2. The backlight assembly of claim 1, wherein the receiving
container comprises a bottom plate and a sidewall protruding from
an edge portion of the bottom plate to define a receiving space;
and the insulating layer is positioned on an exposed interior
surface at the bottom plate.
3. The backlight assembly of claim 2, wherein the light-generating
unit comprises a plurality of point light sources, and further
wherein the backlight assembly includes a plurality of power supply
lines formed on the insulating layer and are connected to the point
light sources.
4. The backlight assembly of claim 3, further comprising a
plurality of heat transfer members each corresponding to an
associated point light source, the heat transfer members being
disposed between the associated point light source and the exposed
interior surface of the bottom plate of the receiving
container.
5. The backlight assembly of claim 4, wherein the heat transfer
members fasten the point light sources to the exposed interior
surface of the bottom plate of the receiving container.
6. The backlight assembly of claim 4, wherein the heat transfer
members comprise one of a thermally conductive adhesive and a
solder material.
7. The backlight assembly of claim 4, wherein the heat transfer
members are integrally formed with the bottom plate of the
receiving container, and the heat transfer members protrude from
the exposed interior surface of the bottom plate.
8. The backlight assembly of claim 7, further comprising an
adhesive member disposed between the heat transfer member and the
point light source to adhere the heat transfer member to the point
light source.
9. The backlight assembly of claim 1, wherein the point light
source comprises: a light emitting diode (LED) chip configured to
generate light; a first electrode and a second electrode that are
electrically connected to the power supply line to apply a power
source to the LED chip; and an encapsulation layer configured to
cover and encapsulate the LED chip.
10. A backlight assembly comprising: a light-generating unit
comprising at least one point light source configured to generate
light; and a receiving container comprising a bottom plate and a
sidewall and receiving the light-generating unit in a receiving
space defined by the bottom plate and the sidewall, the point light
source of the light-generating unit being formed on the bottom
plate of the receiving container.
11. The backlight assembly of claim 10, further comprising an
electrically insulating material positioned on an exposed interior
surface of the bottom plate, wherein the light-generating unit
further comprises a power supply line configured to transfer a
power to the point light source, and further wherein the power
supply line is formed on the electrically insulating material.
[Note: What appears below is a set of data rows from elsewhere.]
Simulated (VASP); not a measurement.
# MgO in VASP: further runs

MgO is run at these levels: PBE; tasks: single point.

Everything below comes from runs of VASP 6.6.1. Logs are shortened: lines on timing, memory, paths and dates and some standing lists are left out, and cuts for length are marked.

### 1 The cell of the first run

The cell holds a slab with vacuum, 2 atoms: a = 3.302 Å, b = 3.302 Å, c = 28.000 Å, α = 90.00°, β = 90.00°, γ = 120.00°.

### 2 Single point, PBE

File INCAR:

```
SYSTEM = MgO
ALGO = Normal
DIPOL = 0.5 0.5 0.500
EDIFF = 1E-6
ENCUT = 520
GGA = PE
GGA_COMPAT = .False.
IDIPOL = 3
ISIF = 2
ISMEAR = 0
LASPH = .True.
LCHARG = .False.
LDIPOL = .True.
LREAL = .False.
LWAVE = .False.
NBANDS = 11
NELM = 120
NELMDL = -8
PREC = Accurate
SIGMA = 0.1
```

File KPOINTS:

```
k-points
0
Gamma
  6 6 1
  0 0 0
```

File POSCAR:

12. The backlight assembly of claim 10, wherein the
light-generating unit comprises a plurality of point light sources,
and an electrically insulating layer is positioned between the
exposed interior surface of the bottom plate and the power supply
line of the light-generating unit to electrically insulate the
point light sources from each other.
13. The backlight assembly of claim 10, further comprising a heat
transfer member disposed between the point light source and the
exposed interior surface of the bottom plate to fasten the point
light source to the bottom plate of the receiving container.
14. A method of manufacturing a backlight assembly comprising:
forming a receiving container comprising a bottom plate and a
sidewall define a receiving space; forming an insulation layer on
an exposed interior surface of the bottom plate; forming a
conductive pattern on the insulation layer; and forming a point
light source on the exposed interior surface of the bottom plate
having the conductive pattern; connecting the point light source to
the conductive pattern
15. The method of claim 14, wherein the insulation layer is formed
by one of coating an insulating material and laminating an
insulation foil, and the insulation layer is formed on an entire
portion of the bottom plate of the receiving container.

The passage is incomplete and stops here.